Crucifixion involved being stripped naked, and then being hung up to die a long, slow, painful death in a public place. For the Jews, the pain wasn't so much the issue. Pain is bad enough...but the humiliation of being naked in public for days on end was perhaps even worse. Jews were the people who gave us the story of Adam and Eve, whose first act on starting to think for themselves was to sew fig leaves together, to cover their nakedness. Jews hated nakedness. And perhaps we can sympathise with them. What would you feel like if you were stripped naked, and then forced to stand in the middle of North End?
Incidentally, crucifixion was deemed so horrible that Romans wouldn't use it on themselves. Roman law forbade Crucifixion to be carried out on a Roman citizen, even a traitor. It was reserved only for slaves and conquered peoples. Crucifixion was such a degrading, humiliating punishment that for centuries, Christians didn't use the cross as a symbol at all. It was so awful to contemplate, so humiliating. Early Christian pictures of Jesus showed him in the guise of a Shepherd, or as the King of Kings. Never on a cross.
Slowly, however, crucifixion fell out of fashion, and with the rise of the Christian Church as a power in the Roman Empire, it was eventually made illegal. Then, as the awful reality of crucifixion began to fade from the public consciousness, the image of a cross became somewhat less awful to contemplate.
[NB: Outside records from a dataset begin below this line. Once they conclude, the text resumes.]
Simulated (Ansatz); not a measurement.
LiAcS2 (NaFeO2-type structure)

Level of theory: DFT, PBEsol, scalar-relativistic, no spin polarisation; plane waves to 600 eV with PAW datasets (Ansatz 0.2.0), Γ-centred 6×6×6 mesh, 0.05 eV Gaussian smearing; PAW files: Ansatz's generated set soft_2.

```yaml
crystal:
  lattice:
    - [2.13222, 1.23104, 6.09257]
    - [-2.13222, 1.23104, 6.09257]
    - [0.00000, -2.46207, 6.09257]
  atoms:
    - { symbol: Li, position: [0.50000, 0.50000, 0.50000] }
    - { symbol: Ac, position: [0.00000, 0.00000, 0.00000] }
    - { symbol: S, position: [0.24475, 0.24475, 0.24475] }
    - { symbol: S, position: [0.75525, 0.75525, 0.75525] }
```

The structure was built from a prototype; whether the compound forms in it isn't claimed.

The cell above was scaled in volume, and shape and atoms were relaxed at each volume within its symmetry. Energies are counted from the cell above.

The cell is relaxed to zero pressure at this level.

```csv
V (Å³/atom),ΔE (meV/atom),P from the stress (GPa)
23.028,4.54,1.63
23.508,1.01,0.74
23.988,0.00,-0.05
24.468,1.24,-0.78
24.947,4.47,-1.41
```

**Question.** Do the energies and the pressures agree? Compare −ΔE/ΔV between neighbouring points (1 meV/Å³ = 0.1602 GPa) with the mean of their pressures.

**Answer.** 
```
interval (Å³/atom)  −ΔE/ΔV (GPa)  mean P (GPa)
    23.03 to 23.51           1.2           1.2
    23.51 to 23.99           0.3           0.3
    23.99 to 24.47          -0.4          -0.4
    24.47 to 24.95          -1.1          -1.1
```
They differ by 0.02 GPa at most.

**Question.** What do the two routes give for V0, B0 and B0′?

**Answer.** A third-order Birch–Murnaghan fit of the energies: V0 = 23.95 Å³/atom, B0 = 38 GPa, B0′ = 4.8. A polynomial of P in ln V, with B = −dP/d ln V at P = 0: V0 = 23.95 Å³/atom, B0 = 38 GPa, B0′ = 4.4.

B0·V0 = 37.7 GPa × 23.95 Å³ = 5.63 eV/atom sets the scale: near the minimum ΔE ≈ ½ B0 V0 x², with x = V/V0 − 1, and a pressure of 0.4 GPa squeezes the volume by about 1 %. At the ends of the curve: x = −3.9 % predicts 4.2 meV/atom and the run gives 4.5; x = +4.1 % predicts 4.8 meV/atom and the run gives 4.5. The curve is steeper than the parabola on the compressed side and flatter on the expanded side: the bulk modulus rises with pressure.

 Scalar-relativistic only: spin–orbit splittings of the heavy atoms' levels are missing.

Alongside that, the image of a cross itself was, in fact, a very old religious symbol. The Egyptians had used it, and so had many other societies. It was a simple symbol which demonstrated an intersection between heaven and earth - a simple way of demonstrating the notion that God is connected to us, and we to God. St Paul used a similar idea in our last reading, just know (2 Cor 5: 17-20) when he talked about us being 'reconciled' to God by the Cross. Sometimes crosses were used to illustrate the four 'elements' - earth, air, fire and water - a reminder of the way that all of life is interconnected.
So, Christians began to use that ancient symbol of God and of nature, and use it to speak of Jesus. In fact, throughout the centuries, the Christian Church, has been very clever at taking ancient festivals, ideas and symbols - and relating them to the life of Jesus.
Now, we see crosses everywhere. They are used as earings and jewellery, we see them on T-shirts and handbags, key-rings and tatoos...small signs of some kind of belief in God. They have lost that primal power as a sign of searing pain and torture. Which is perhaps a good thing. Instead of pain, the cross now represents hope to the modern mind. It is no longer a sign of humiliation and death, something to feel frightened and ashamed of. Instead it is sign of God, and a sign of hope. Perhaps we can even learn from some of those ancient societies - and begin to see the cross again as a sign of the way God reaches into human life and transforms it.
Last year, at this Good Friday service, we used a series of readings which helped us to get some idea of what the reality of Roman crucifixion was like. I'm sure that those of you who were here will remember the reading of a doctor's account of the pain - of how fluid would fill the lungs of the crucified victim, and the excruciating pain of the sagging weight of the body on the wrists, nailed into wood. That was fine. It was, I hope, both interesting and moving. I hope it helped us to realise what Jesus went through, unwillingly but obediently, for us and for all humanity.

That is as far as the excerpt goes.